|Currency Name||Manx Pound (pre-decimal)|
|System||1 Pound = 20 Shillings, 1 Shilling = 12 Pennies|
The Manx pound (Manx: Punt Manninagh) is the currency of the Isle of Man, in parity with the pound sterling. The Manx pound is divided into 100 pence. Government notes and coins, denominated in pounds and pence, are issued by the Isle of Man Government.
The first Manx coinage was issued privately in 1668 by John Murrey, a Douglas merchant, consisting of pennies equal to their English counterparts. These "Murrey Pennies" were made legal tender by order in 1679, when the Court of Tynwald outlawed the unofficial private coinage that had been circulating prior to and alongside John Murrey's pennies (English coinage was also allowed by this Act).
In 1708, the Isle of Man Government approached the Royal Mint, and requested that coinage be issued for the island. The then Master of the Mint, Sir Isaac Newton, refused. As a result, the first Government issue of coins on Man took place in 1709. This coinage was made legal tender on 24 June 1710. In 1733 Tynwald took the opportunity to prohibit the circulation of any "base" (not silver or gold) coinage other than that issued by the Government.
Because of the similarity between Manx and British coins, it was profitable to change shillings to Manx coinage and export them to Great Britain, making a profit of £2 for every £12 in Manx coinage so transferred. This happened on such a scale that by 1830 the island was almost totally deprived of copper coinage.
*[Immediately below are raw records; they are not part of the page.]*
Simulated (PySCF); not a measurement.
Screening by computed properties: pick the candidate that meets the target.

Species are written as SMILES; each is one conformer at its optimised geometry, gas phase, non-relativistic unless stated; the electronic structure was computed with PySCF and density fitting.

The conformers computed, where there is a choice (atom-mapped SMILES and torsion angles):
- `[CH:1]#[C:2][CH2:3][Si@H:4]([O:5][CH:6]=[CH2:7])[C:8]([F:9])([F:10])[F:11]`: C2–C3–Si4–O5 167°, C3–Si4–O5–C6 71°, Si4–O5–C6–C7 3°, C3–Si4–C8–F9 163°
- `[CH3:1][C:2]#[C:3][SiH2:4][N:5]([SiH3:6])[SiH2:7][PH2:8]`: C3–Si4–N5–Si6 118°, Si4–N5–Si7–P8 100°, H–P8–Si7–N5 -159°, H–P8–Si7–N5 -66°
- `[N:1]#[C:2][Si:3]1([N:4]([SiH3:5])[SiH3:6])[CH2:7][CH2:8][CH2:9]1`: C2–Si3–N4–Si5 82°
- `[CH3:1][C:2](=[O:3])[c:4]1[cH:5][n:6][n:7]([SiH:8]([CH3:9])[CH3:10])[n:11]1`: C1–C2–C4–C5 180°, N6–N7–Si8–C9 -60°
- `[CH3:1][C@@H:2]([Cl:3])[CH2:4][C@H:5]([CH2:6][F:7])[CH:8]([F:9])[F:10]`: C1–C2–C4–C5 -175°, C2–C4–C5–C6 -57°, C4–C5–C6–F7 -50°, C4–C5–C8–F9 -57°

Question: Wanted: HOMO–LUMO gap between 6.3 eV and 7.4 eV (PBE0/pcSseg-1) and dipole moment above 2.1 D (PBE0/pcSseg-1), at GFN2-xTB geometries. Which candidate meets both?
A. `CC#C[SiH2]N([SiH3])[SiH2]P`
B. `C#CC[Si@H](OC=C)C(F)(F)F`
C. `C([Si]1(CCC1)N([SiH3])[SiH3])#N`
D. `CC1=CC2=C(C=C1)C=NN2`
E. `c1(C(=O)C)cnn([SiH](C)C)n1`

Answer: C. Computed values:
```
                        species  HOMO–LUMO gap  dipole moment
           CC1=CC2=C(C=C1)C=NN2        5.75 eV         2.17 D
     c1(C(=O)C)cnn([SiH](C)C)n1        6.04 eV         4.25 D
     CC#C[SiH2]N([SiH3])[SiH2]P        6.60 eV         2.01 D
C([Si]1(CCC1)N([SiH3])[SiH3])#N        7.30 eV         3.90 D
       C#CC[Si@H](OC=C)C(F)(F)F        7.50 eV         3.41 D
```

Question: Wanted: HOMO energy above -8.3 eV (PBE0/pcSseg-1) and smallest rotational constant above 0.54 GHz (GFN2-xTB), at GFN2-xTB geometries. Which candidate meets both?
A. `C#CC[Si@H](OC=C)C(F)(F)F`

In an attempt to resolve this problem, a proposal was introduced to abandon the separate Manx coinage in favour of British coins. This was rejected by the House of Keys in 1834 but they were overruled by the British Government in 1839. An Act was passed declaring that "... the currency of Great Britain shall be and become, and is hereby declared to be, the currency of the Isle of Man", and this remains Manx law to this day. There was resentment on Man to this change, with some islanders feeling defrauded, and serious rioting took place in Douglas and Peel. These were known as the 'Copper Row' riots, and were put down by the Manx militia.
The Royal Mint issued a total of £1,000 in copper coins. Following an Act in 1840, these were valued at 12 pence to the shilling. All coins issued before 1839 were declared by this law to no longer be 'current' and were recalled by the Board of Customs and exchanged by the Royal Mint at their original nominal value for the new coinage. After 1839, no further Manx coins were issued, and they gradually became scarce and were replaced in general circulation on the island by the coinage of the United Kingdom. They did not cease to be legal coinage on Man until decimalisation in 1971. Banknotes had been privately issued for the island since 1865.
In 1971 the United Kingdom moved to a decimal currency with the pound subdivided into 100 pence. The Isle of Man Government, having issued its own banknotes for ten years, took the opportunity to approach the Royal Mint and request its own versions of the decimal coins, which were introduced in 1971.